Performance degradation and heap overflow with large collection binding input

Hi everyone,

I’m working on a query pattern where I pass a large number of entity IDs into the query as a collection binding. Here’s a simplified version of the query:

[:find ?MaterialImpl1
 :in $ [?MaterialImpl1 ...] ?MaterialImpl1_value_0_VR
 :where
 [?MaterialImpl1 :Model/typeName ?MaterialImpl1_value_0_VR]]

When the number of IDs is relatively small (e.g., up to 100,000), the query executes within a reasonable time (a few seconds). However, once the input size increases (e.g., around 1,000,000 IDs), I observe a drastic performance slowdown. Eventually, the query fails with a Java heap space overflow, which I assume is due to memory pressure during query execution.

I’m trying to understand: Is there a known upper limit or best practice for using large collection bindings like [?e ...]?

Any advice or experiences would be appreciated — thank you!
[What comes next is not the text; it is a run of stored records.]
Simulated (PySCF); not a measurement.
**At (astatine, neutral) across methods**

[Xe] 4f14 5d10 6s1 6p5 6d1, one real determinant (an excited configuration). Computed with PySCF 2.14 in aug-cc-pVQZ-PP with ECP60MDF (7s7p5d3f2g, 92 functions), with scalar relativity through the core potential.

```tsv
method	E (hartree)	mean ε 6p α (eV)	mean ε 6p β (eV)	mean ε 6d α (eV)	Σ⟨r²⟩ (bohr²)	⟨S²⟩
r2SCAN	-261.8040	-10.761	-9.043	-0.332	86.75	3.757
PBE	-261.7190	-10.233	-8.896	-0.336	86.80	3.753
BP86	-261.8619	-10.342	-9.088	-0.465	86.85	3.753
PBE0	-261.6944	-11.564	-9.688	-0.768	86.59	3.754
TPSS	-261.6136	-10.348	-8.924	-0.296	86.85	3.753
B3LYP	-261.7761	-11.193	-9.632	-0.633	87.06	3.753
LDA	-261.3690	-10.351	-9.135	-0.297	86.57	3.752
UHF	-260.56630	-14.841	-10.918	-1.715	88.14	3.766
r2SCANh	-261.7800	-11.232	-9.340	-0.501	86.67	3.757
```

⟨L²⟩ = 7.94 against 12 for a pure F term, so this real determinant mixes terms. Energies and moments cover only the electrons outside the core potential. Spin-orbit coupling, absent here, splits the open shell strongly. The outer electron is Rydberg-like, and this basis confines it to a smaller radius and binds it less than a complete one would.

Additionally, I’ve noticed that if we run a query like this:

[:find ?MaterialImpl1
 :in $ ?MaterialImpl1_value_0_VR
 :where
  [?_ :someAttribute ?MaterialImpl1]
  [?MaterialImpl1 :Model/typeName ?MaterialImpl1_value_0_VR]]

where ?MaterialImpl1 ends up containing exactly the same set of entity IDs as in the problematic case, the query executes much faster and is more memory-efficient.

The issue is that it’s not always possible to construct the query this way, since the set of entity IDs bound to ?MaterialImpl1 may come from multiple places in the application logic, not just from a single [?_ :someAttribute ?MaterialImpl1] clause. In those cases, we are forced to pass a large collection as an input binding, which causes the performance degradation and memory pressure described in this thread.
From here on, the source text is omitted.